Hack 20 Create Well-Formed XML with Minimal Manual Tagging Using an SGML Parser

Convert minimal markup into XML with James Clark's SP.

The problem of converting plain text into basic, well-formed XML occurs over and over again in XML processing. As a general rule, I like to get data into XML as quickly as possible and leave it in XML for as long as possible (preferably forever). The sooner I can get data into XML, the sooner I can bring all my XML-processing tools and knowledge to bear on the data-processing challenges.
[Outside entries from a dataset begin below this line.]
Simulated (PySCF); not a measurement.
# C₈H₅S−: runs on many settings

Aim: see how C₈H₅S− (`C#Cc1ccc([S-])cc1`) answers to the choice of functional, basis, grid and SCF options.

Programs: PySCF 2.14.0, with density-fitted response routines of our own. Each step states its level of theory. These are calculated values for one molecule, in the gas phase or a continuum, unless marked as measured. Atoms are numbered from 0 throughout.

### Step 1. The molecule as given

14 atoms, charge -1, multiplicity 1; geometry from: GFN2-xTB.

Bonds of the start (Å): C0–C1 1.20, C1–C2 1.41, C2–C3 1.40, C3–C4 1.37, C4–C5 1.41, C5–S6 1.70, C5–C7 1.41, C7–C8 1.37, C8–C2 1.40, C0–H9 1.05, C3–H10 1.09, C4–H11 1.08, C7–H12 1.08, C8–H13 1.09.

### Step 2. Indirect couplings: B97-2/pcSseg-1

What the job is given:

When the volume of markup to be created is small, hand-editing using one-off text editor macros is a powerful technique. For higher volumes of markup, a custom program is often the best way to go?Python, Ruby, and Perl, for example, all excel at this sort of work.

Sometimes, the quickest way to get data into XML is by combining judicious use of hand-edits and automatic addition of the markup required using an SGML parser. XML is a subset of a much larger markup technology standard known as SGML (ISO 8879:1986), which has been an international standard since 1986. SGML provides a variety of mechanisms, not found in XML, to minimize the amount of tagging required in documents. Collectively, these techniques are known as markup minimization features. By using an SGML parser to process text, it is possible to take advantage of the tag minimization features to automatically add markup and help create well-formed XML documents.

In these examples, we will use James Clark's SP SGML parser. You can download it from http://www.jclark.com/sp/. The examples in this hack assume that SP has been installed in the working directory for the book's files.

2.11.1 From HTML to XML

You may already be familiar with some of SGML's tag minimization capabilities, as they are used extensively in HTML. (HTML is an example of an SGML application?by far the most successful SGML application in the world.)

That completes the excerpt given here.